I posted the first part of this on Monday. A Young Woman’s Stupidity. Because together, the story is a little too long for just one post. And also because part one was the background and the ending is more of a Pour Your Heart Out post.
I didn’t have to work that day, so I’d gone to the gym that afternoon. I was running late for our CIT subs meeting and thought about changing out of my gym clothes before heading in so that it wouldn’t be obvious that I’d had the day off. But, I shrugged it off. No one had needed me that day and we didn’t have to work if no one needed us.
So, I bounced into the meeting and joked that I’d taken the day off because I’d had to deal with Mrs. D the Dragonlady the day before. Nick laughed and the four of us had a short meeting in his classroom.
When the other two girls got up to leave, Nick asked me to stay. No big deal. We talked all the time.
He sat beside me and just stared at me for a minute. I started wondering if I was in trouble for not working as much as they had expected me to. It really wasn’t my fault: I worked when the teachers called me, but I had a lot of days off and a lot of days when I only worked an hour or two.
But, that wasn’t it at all.
Nick said that he was worried about me. That I didn’t seem as happy as I was back when we’d first met. That he had a feeling that things weren’t going so well with my fiance.
My whole body just crumpled. He was completely right. Things were not going well at all and because I’d moved to his town, I didn’t have any friends of my own to be able to talk to this about. I nodded and tried not to cry.
Oh, how I needed a friend to talk to about this. I was so glad that Nick was there for me.
Until he started talking more.
Because he wasn’t offering me a shoulder to cry on.
He was telling me how beautiful he thought I was. How I’d been like a shining light to him at the interviews, which is why he remembered me and called to check on a job for me. That it had been him to tell Central Office to give me this position so that he could spend time with me.
My head began to spin. I felt like I was watching this conversation from somewhere over near the classroom door, instead of right beside Nick.
He told me that a woman like me needed a man to take care of her. He told me the days and times when his wife wouldn’t be home and said that I could come over and he could take care of the needs that obviously weren’t being met at home.
I sat there silently, not knowing what to say. Hoping that if I didn’t say a word, maybe we could pretend this whole thing hadn’t happened.
Nick patted my hand and told me to think about it, that he’d see me the next day because he had a meeting at the school I was working at tomorrow.
I grabbed my car keys and practically ran out of the school. I got into my car, drove a few blocks and then pulled over and cried.
When I pulled myself together, I drove home. Immediately, I typed out all he had said. Thinking that maybe I’d misunderstood what had happened. Writing always helped clear my head. And maybe I’d need to remember what had been said.

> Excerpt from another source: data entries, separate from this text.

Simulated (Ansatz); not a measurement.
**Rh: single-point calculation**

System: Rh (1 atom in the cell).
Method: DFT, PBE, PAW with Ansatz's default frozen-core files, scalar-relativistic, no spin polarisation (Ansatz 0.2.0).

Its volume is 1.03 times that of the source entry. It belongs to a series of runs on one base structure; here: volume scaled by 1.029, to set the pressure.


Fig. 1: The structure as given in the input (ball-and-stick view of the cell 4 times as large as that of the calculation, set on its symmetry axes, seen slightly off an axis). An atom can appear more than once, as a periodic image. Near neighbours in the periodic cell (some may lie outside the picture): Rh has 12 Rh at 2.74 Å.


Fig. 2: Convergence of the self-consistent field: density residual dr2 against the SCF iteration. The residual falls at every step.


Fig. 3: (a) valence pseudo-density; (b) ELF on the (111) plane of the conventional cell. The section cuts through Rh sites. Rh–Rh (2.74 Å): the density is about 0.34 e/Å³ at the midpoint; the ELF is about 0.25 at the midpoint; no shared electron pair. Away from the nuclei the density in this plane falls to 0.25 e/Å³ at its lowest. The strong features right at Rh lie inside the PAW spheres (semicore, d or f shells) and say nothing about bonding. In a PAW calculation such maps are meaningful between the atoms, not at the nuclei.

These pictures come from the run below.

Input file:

I was in bed when X got home and I pretended to be asleep because I didn’t want to talk about it. The next morning, when he was getting up to go to work, he asked me why I wasn’t getting up since he knew I was supposed to work that day. I whispered that I didn’t feel well.
He was annoyed with me and told me that I needed to get up and go. I burst into tears and told him that Nick would be at that school today and I didn’t want to see him. And then I spilled what had happened. I could see X’s hands curling into fists and I had to calm him down.
The next night, Nick called me and said that he was sorry for what had happened. That he’d completely misread the situation and didn’t want to disappoint me or lose me as a friend. I didn’t say much, because I had no idea what to say. And then he reassured me that nothing would change as far as work went.
Those words made me panic and think that this would change my job. It could affect my job for years to come.
While I was still in shock from what had happened, I was in fact smart enough to seek help and an attorney sent a letter to Nick on my behalf, clearly stating that he had crossed a line and that I expected that nothing like this would happen again. It also stated that I expected that none of this would affect my career in the future.
After this, the phone calls from Nick stopped. We didn’t have a weekly meeting any more and when we did meet, we met at a table outside his boss’s office at the Central Office. The tone of the meetings changed and were kept completely professional.
Though Nick never again made an inappropriate comment to me, the event changed me. Anytime I was talking to a male, I would question his motives. I held myself back and became very guarded.
I look back now and realize that I should have seen this coming. I also realize that while Nick was in the wrong, I was not innocent: I should have been more professional from the start.